Provincial Court Judge Elizabeth Bayliff said something in Williams Lake a few weeks ago that has stuck in my heart ever since.
She was sentencing a local 30-something-aged man to serve a seven-day jail sentence.
The man struggles with alcohol.
Recently he’d been discovered by police passed out on the floorboards of a shack behind a pub.
The description of him lying there in the shack was heartbreaking, Bayliff told him.
“You are worth so much more than that,” she said, looking directly into his eyes.
Growing up our mom always said to us: “There but for the grace of God go I.”
It was her way of saying we shouldn’t judge anyone. That we should not think less of anyone, no matter what.
“You don’t know their story,” she insisted.
And mom probably grew up hearing the same message from her mom.
One time during summer vacation in Vancouver, I told my Granny I’d seen women prostitutes on Davies Street.
My tone caused her to beetle over in her wheelchair, gently grab my arm, and look at me intently.
“You are not better than those women,” she told me. “You don’t know why they are on the streets.”
I was 10 years old. I knew she was right and was grateful she’d pointed that out to me.
A decade later when I moved to Winnipeg from Nelson where I grew up, I remember laughing the first time the wind blew on me while I was standing on that famous corner of Portage and Main.
It blew on everyone, no matter who they or we were, I realized.
This morning I read that being grateful helps us face the day more readily.

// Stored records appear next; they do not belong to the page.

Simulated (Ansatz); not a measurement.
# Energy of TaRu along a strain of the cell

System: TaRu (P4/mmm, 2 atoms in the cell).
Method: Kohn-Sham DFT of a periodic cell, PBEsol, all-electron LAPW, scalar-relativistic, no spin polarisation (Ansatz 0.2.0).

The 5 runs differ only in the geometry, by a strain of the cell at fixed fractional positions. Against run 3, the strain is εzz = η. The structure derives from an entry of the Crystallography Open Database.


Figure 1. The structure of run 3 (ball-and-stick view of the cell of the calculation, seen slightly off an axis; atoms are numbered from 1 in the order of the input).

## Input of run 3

It helps because it makes us realize we are not totally self-made and totally self-sufficient on this earth.
As I look forward to celebrating my 53rd day of the turkey with my children and spouse, I hope I will remember to be grateful.
It’s an art and a challenge and it does take years.
People will say they don’t like receiving, they only like to give.
But when we let people give, we help make them feel worth something.
That day in court Bayliff gave that man something I hope made a difference.